The idea itself is simple: you have a sample of observations from a Poisson (counting) process (where events occur randomly over a period of time). You probably have a chart that shows time on the horizontal axis, and how many events occurred on the vertical axis. You suspect that the rate at which events occur has changed somewhere over that range of time… either the event is increasing in frequency, or it’s slowing down — but you want to know with a little more certainty. (Alternatively, you could check to see if the variance has changed, which would be useful for process improvement work in Six Sigma projects.)

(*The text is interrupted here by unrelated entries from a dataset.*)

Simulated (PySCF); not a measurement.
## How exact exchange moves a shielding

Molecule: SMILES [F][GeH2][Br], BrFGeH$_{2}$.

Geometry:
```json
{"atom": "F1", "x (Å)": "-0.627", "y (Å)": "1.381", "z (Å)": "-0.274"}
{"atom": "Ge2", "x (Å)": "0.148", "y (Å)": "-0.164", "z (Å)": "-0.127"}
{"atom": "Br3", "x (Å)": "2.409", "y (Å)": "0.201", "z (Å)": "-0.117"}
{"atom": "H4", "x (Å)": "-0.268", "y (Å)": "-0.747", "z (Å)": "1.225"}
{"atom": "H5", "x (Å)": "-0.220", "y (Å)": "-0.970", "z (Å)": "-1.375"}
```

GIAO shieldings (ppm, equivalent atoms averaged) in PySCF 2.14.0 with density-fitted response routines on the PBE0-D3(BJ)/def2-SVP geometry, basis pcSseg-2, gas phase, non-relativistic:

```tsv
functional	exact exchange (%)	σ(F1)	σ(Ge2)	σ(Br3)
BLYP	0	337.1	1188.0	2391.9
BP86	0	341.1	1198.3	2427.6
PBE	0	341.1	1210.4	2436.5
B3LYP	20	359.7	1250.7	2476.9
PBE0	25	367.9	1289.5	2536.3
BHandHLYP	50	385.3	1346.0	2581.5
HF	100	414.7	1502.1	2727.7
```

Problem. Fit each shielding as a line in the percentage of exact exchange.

You want to estimate the rate at which events occur BEFORE the shift (mu), the rate at which events occur AFTER the shift (lambda), and the time when the shift happens (k). To do it, you can apply a Markov Chain Monte Carlo (MCMC) sampling approach to estimate the population parameters at each possible k, from the beginning of your data set to the end of it. The values you get at each time step will be dependent only on the values you computed at the previous timestep (that’s where the Markov Chain part of this problem comes in). There are lots of different ways to hop around the parameter space, and each hopping strategy has a fancy name (e.g. Metropolis-Hastings, Gibbs, “reversible jump”).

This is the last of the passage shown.